Local Aboriginal people have been involved with the design and artworks on site, which reflect the colours of the ochres. Gubur Dhaura is a success story, where a site of Aboriginal cultural significance has been exempt from suburban development and made into a wonderful community park with artful interpretation to reveal the layers of history.
How to get there?
From Gungaderra go straight at the traffic lights into Manning Clark Crescent. Take the first fight into Henry Kendall and the first left into Diane Barwick Street.
From the Visitors Centre return north on Northbourne Avenue. After 6.5km turn left at Flemington Road and continue 4.5 km turning left into Manning Clark Crescent.
Why is this interesting?
Gubur Dhaura is the Ngunnawal name for ‘ochre ground’. In the past the Ngunnawal people invited other tribal groups here to acquire ochre for ceremonies, trade and other purposes.
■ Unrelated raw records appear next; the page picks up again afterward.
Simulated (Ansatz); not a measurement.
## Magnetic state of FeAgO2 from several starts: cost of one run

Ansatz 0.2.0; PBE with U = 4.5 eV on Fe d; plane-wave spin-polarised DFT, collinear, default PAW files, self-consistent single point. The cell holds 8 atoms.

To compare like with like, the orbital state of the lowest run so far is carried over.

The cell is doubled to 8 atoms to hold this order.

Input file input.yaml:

Early European settlers were also drawn here for its geological features, namely iron ore, gold and kaolin (pipeclay). The kaolin was extracted for local whitewashing of houses and used by the Canberra Brickworks.
The site, which covers about 6 hectares, is elevated giving a scenic vista that allows a visual panorama of all major mountains and mountain ranges in the Gungahlin basin. The site also forms an integral part of the cultural significance to the Ngunnawal people.